Central African Republic
Q. – Let’s talk about the Central African Republic. Needless to say, the interim President is calling for French troops to be stationed over the long term – more than a year now. Firstly, can you confirm that this could happen, and do there need to be more emergency troops, as the President of neighbouring Congo is calling for, bearing in mind that there are the French and MISCA [AFISM-CAR] troops on the ground?
THE MINISTER – There are the French and MISCA troops. There are 1,600 French and President Hollande has decided to send 400 extra troops. So there will be 2,000 French soldiers. The number of African MISCA forces is increasing to 6,000 soldiers. We have also – and this requires very firm diplomatic efforts – secured the Europeans’ support.
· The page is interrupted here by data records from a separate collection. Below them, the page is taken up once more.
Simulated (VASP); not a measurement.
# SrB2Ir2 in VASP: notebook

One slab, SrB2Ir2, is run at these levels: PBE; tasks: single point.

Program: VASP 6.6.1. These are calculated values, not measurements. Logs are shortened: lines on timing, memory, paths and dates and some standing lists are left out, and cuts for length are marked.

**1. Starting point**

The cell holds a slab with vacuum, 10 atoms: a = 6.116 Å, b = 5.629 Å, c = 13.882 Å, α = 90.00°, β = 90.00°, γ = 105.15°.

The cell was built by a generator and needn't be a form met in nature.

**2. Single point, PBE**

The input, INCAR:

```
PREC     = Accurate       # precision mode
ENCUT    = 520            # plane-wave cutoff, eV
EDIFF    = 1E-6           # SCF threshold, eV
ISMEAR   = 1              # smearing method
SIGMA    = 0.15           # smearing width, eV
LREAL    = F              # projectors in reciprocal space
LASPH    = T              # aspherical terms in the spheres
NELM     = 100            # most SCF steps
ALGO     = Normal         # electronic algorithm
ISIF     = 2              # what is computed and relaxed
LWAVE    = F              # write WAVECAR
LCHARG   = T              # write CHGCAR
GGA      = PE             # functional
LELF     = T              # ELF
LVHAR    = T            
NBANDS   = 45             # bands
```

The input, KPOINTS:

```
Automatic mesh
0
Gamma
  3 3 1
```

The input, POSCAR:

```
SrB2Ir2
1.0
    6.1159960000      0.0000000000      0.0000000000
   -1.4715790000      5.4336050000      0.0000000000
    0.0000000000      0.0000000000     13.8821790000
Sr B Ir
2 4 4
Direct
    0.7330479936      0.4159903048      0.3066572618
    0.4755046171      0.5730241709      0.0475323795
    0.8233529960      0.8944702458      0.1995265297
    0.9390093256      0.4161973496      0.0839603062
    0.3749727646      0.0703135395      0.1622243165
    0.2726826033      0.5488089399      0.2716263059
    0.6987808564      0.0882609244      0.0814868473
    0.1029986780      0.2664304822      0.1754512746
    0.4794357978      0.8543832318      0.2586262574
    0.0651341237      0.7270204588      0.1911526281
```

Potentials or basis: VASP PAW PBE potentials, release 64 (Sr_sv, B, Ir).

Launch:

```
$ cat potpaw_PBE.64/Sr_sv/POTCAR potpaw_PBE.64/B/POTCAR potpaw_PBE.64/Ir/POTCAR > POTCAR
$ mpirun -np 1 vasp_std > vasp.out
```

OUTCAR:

Mrs Ashton, the European Union’s High Representative for Foreign Affairs and Security Policy, said she could get 1,000 well trained, well equipped troops in March; that’s very important. It’s going to give us extra capacity.
Q. – And on the length of the mandate?
THE MINISTER – We’ve asked for the Blue Helmets to take over, i.e. it would be a UN operation, because it’s going to require the permanent stationing of troops. Among these troops there will be Africans, of course, and non-African soldiers. The figure quoted by the UN and Mr Sassou-Nguesso, in an interview published this morning, is 10,000 troops. We have to attain this.
Q. – So this is pretty much a permanent stationing, because the elections are going to have to be held, then a new government set up, then the issue of Christian-Muslim rivalry settled.
THE MINISTER – The Central African Republic is going to be one of those countries in the world where, to put the state back together, the UN has to intervene. It’s the United Nations’ role and France will play its part. France was the first to intervene.
Q. – It was supposed to be a six-month policing operation…
THE MINISTER – I said at the outset that we would intervene because we were looking at a situation of virtual genocide. We intervened only about four hours after the United Nations authorized us to on 5 December. We don’t intervene if there’s no international authorization.
On the eve of this intervention, there were nearly 1,000 deaths in the country. We stopped this virtual genocide. At the same time, everything has to be rebuilt, it’s very slow, very tough, and there need to be not just troops on the security front, but also considerable resources on the humanitarian front. The political transition also needs to be prepared. Ms Samba-Panza, whom I met, is absolutely remarkable, but she’s a transitional president, so the elections will have to be prepared.
Q. – Let’s be frank though, we’re there for a very long time.
THE MINISTER – We don’t imagine that as soon as the peacekeeping operation is set up, French troops will go from 2,000 to zero, but it isn’t our role to stay there permanently.
Q. – We’re going to be there more than a year.
THE MINISTER – Our intervention began in December. Previously, we had nearly 300 troops over there. I think we’ll stay, including at the start of the peacekeeping operation. (…)./.